Re: Found
I was doing my laundry at the overpriced Laundromat across from the Safeway on upper Shattuck (for reasons too dull to go into). I had a twenty I needed to break to get change for the dryers, so I wandered a few doors down to Black Oak Books, one of the best used bookstores in the Bay Area.
I found a new copy of Cory Doctorow’s new book, but I only had a twenty, so I wandered into the back to the bargain pocket books section (“All pocket books, $2.00”). It was a very good decision: I found a first or near-first paperback edition of “Ada” (Fawcett-Crest/McGraw-Hill, 1970), which happens to be my favorite Nabokov novel ever (some previous owner paid a dollar for it someplace else, according the penciled price in the corner; I still had to pay two).
Printing History:
McGraw-Hill edition published May 1st, 1969
First printing, April 1969
Second Printing, April 1969
Third Printing, May 1969
Fourth Printing, July 1969
Fifth Printing, October 1969
(Ed. Note: It was a really popular book)
Selection of the Literary Guild, May 1969
First Fawcett-Crest printing, May 1970
The really fascinating thing about it is the cover. Nabokov is one of the greatest literary figures of the twentieth century, but the cover design on this one is hideous.
First, there’s the lurid teaser copy: “The new bestselling ‘Erotic Masterpiece’ from the author of ‘Lolita’!”
Finally, the cover art; it’s difficult to adequately convey how ugly it is. This being published in 1970, and it being an “Erotic Masterpiece”, someone came up with a psychedelic-Peter Max-style collage of naked women in the shape of a butterfly, in pinks, oranges, and light blue; it’s a style of art familiar to anyone who’s ever bought an early, swingin'-hippie-free-love-Monterey-Pops paperback edition of Robert Heinlein. It looks like cheap soft porn.
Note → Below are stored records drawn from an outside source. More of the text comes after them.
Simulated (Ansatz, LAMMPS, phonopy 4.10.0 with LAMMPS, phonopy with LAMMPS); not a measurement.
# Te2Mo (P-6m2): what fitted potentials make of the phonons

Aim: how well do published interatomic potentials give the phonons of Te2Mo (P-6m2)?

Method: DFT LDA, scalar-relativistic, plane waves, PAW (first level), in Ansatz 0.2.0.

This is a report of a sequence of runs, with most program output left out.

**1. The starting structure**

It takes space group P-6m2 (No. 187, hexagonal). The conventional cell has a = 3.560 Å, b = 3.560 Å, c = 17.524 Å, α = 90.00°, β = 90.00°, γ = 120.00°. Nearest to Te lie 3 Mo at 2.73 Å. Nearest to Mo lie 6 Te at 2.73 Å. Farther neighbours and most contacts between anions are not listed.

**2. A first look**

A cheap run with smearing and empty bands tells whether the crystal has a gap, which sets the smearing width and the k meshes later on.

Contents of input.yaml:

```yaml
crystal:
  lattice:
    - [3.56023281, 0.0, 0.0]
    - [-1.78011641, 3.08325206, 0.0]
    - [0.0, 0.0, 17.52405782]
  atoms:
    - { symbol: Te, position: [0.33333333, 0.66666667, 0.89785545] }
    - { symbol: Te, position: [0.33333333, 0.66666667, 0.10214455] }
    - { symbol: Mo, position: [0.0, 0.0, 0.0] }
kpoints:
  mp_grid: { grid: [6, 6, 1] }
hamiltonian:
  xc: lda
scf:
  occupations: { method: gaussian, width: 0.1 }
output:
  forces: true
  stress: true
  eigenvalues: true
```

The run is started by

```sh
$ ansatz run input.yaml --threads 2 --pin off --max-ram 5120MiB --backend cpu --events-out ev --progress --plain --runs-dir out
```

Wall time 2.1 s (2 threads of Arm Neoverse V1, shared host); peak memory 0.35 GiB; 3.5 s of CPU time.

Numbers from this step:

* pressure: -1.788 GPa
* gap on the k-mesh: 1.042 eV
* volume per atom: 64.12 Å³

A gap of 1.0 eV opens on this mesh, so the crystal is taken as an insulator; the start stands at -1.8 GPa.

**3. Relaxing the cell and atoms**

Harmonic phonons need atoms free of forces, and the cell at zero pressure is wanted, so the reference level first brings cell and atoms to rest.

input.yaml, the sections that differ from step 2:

Compare this to my cherished modern Vintage books annotated version I received as a gift a few years ago: tasteful cream-colored cover, featuring a black and white picture of a young naked girl silouhetted against flowers.
Book marketing was different back then. These days, every new book has an arty photo-collage and title that usually has nothing to do with the story. People who buy books are sensitive to those things (arcane aesthetics as a marketing tool). Thirty-three years ago, things were different. Everyone bought books, more or less, and there were two castes of literary consumers: hardcover, and paperback. Hardcover readers were bibliophiles; professional types with education, money, and standards. They spent money on books they expected to read more than once and keep around for a while. Paperback readers were just the opposite: they slapped down $1.00 for a cheap thrill and then threw it out. Ergo, the fascinatingly quaint poor taste of the cover art for this particular literary masterpiece.
Anyhow, I covered the ugly one with a page from an old Hello Kitty calendar (February, with a picture of everyone’s favorite Japanese feline kawaii goddess demurely holding an “I Love You” heart in front of her. I thought it was perversely appropriate.).